Remember, clubs also already have tax-free status and huge land holdings, many of which which are on $1-a-year “peppercorn” leases. On top of this, the report also recommends a whole series of tweaks to the existing tax regime, stamp duty, regulation and the like to encourage clubs to move into the sector. It also says volunteers should staff the clubs’ aged and child care centres in exchange for a stipend that would offset their university HECS debt.

This will all be done through amalgamating struggling clubs and smoothing the transfer of poker machine entitlements. The NSW Coalition government has a memorandum of understanding with the industry to support this process. Poker machine reform in NSW has already saved clubs $200m since 2011. And tweaking ClubGRANTS wouldn’t be a Herculean labour.

In essence, the more clubs make from pokies, the more revenue is captured by that 0.4% tax liability, which clubs want to be able to claim against to fund services. This turns kids and the elderly into insurance against poker machine reform. You can see the lines now: “clubs support the community, and any change to poker machines will threaten our ability to keep thousands of childcare and aged care places open...”

When I asked the McKell Institute’s executive director, Sam Crosby, whether funding such a scheme through tax concessions would entrench clubs’ ability to collect poker machine revenue, he told me that “poker machine revenue is entrenched. Nobody has been able to do anything about it, so why don’t we use it to do something good?”

It’s hard to agree, given that Crosby’s colleague at the McKell Institute, Tara Moriarty, who will launch the report next month, is a senior vice president of NSW Labor and high-profile opponent of Andrew Wilkie’s push for pokies reform under the Gillard government. If the political environment around poker machine reform is unchangeable, it’s because Labor has been the political beneficiary of gambling donations, and in the ACT, rakes in cash from its affiliated clubs.
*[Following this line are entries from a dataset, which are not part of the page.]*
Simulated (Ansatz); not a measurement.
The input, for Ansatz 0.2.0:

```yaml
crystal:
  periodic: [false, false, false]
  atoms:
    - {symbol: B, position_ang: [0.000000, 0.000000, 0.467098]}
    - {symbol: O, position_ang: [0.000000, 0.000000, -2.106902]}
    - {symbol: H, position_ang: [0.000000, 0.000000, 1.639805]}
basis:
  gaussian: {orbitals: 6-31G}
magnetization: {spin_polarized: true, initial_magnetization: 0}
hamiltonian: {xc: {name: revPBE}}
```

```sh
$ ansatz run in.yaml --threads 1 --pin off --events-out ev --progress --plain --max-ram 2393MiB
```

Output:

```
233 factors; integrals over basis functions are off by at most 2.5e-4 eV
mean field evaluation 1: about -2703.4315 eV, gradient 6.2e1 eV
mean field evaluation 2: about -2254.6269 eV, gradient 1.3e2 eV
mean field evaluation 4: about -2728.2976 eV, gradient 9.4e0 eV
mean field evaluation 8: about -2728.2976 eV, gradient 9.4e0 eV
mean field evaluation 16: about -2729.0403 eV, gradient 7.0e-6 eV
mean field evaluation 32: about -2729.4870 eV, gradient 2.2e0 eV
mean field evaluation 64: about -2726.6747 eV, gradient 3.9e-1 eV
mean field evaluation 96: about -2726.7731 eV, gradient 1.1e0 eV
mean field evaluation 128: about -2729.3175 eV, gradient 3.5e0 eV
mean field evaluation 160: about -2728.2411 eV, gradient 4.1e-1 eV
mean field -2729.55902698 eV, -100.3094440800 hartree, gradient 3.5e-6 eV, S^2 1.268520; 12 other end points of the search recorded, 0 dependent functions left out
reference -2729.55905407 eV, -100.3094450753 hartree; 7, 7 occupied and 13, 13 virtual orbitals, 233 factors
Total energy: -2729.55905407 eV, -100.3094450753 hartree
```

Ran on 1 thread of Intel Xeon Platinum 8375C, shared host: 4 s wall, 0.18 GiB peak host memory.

The report is being launched by Moriarty and the NSW treasurer next month. The idea of handing over essential services to pokie palaces is likely to enjoy broad support in the political class. It’s easy to see why: the sector has been chronically underfunded, and is caught between the proposition of stricter means testing for high-income earners and United Voice’s Big Steps campaign, which would see childcare workers paid professional wages in a sector-wide transformation to “early childhood education”. That will likely involve expensive wage subsidies; without them, low-income families will be priced out of childcare altogether. Neither prospect is politically easy.

This is what happens when essential services aren’t funded properly by government: bizarre ideas like this suddenly become credible, and before you know it, they get implemented. How many more reminders do we need?